3D-printed prefab homes aim to disrupt construction market

The recipient of the 2020 CAMX Unsurpassed Innovation AwardMighty Buildings Inc. (Oakland, Calif., U.S.) was founded in 2017 with the goal of disrupting home construction using large-format 3D printing, advanced materials and automation.

“We observed that, after massive disruption going on in other sectors, home construction in the U.S. was still using largely the same technologies and processes we have been using for decades and, in some cases, centuries,” says Sam Ruben, chief sustainability officer (CSO) and one of the company’s four co-founders. He adds that traditional home construction methods“are often labor-intensive, materially wasteful and energy-inefficient.”

This was particularly evident in California, which, as its population has grown, has faced a long-standing housing shortage and lack of affordable housing for low- to middle-income residents. In August 2020, the average price of a single-family home in California reached a record $706,900.

At the beginning of 2017, California changed its state regulations to encourage the construction of accessory dwelling units (ADU) — standalone housing units built on the same property of a house or other primary dwelling, which can be used for guest or office spaces, or as small, affordable living spaces. Seeing this new regulation as an opportunity, Mighty Buildings’ founders applied to startup accelerator Y Combinator (Mountain View, Calif., U.S.). Accepted for the Winter 2018 cohort, the newly formed Mighty Buildings company began to leverage the founders’ combined experience in 3D printing (CTO Dmitry Starodubtsev), business (CEO Slava Solonitsyn), robotics and automation (COO Alexey Dubov) and sustainability and housing policy to develop the Mighty Buildings team and technologies.
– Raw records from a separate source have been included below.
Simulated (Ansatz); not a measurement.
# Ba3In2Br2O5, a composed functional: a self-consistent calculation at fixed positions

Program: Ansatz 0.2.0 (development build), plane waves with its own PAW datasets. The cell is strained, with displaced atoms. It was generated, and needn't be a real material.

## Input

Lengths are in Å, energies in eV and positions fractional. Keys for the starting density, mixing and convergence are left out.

“From the beginning, our vision has been to develop a material and technology that will allow us to unlock the productivity needed in construction to address the housing affordability crisis,” Ruben says. “We developed [our] material and printing technology after recognizing the need for a new way to build, in order to address the lack of efficiency in construction that has led to a global housing crisis.”